SPORTS> Event Info
'Fan-friendly' National Tennis Center
(chinaopen.com.cn)
Updated: 2009-09-24 17:23

'Fan-friendly' National Tennis Center

The National Tennis Center looks like a flower from a distance

The flower-shaped National Tennis Center is meticulously designed for natural ventilation to ensure the quality of the competitions for athletes and spectators.

The center's three main courts are dodecagonal with each of the 12 sides as a stands. The gray cement walls around each of the 12 sections form 12 stands which look like 12 petals of a lotus flower in the Olympic Forest Park.

With 17 competition courts, the venue covers a surface area of 16.68 hectares and has a building area of 26,514 square meters. The venue has a capacity of 17,400 seats, including 10,000 seats in the main court; 4,000 seats in the No. 1 court; 2,000 seats in the No. 2 court; and 1,400 seats in the seven preliminary competition courts at the No. 2 platform.

'Fan-friendly' National Tennis Center

The tennis court under the blue sky

The main court is the biggest among the three "lotus flowers." Its "petals" are sustained by 48 sloping beams, each weighing 62 tons with a length of 17 meters. On October 11, 2009, some 10,000 spectators will gather here to watch the final matches of the 2009 China Open Tennis Tournament.

Taking into account the small size of the tennis ball and its high speed, the architects have designed a steep stands which gives the spectators the best sight line, according to Zheng Fang, chief architect of China State Construction International Shenzhen Design Consulting Company, Ltd.

'Fan-friendly' National Tennis Center

Full view of the main court

For the same purpose, the height difference between the stand rows is nine cm, instead of six cm for other tennis stands, he added.

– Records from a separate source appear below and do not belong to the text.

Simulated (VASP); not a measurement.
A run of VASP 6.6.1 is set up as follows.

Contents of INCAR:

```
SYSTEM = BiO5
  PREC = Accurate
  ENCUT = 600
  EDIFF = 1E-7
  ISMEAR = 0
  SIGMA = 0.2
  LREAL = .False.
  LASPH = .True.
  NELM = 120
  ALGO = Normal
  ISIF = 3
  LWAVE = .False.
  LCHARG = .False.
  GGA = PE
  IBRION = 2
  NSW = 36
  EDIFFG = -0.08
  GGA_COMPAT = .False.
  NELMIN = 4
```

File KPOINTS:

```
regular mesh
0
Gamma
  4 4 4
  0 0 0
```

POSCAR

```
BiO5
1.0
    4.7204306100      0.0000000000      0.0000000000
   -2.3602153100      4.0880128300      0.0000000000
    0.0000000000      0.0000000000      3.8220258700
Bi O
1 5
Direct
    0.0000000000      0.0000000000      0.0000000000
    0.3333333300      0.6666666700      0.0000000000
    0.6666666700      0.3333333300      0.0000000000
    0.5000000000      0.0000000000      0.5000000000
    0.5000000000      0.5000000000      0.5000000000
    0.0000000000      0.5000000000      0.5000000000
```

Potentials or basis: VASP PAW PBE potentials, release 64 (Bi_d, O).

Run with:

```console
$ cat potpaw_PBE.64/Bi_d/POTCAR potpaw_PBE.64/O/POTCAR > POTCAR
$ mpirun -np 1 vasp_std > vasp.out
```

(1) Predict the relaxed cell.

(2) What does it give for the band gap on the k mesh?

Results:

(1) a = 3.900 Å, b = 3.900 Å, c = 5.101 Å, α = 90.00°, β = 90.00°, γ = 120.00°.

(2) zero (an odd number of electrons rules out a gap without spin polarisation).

The seats for the people with a disability are installed alternatively with ordinary seats; thus disabled people can sit side by side with ordinary people to watch the competitions.

The natural ventilation concept was introduced in the design of the center to solve the problem of high temperatures.

Several devices to draw natural wind are installed to send the cooling breezes to the competition court through channels around the venue. The system can lower the court temperature by five degrees Celsius.

At high temperatures, the automatic sun-shading curtains attached to the roof are able to fall to shade the quadrangular orifices between the "petals" from the sunlight, Zheng said.

Designers have taken advantage of the inclination of the forest park's landscape to build a center on a mild west-east slope, in perfect harmony with its surroundings.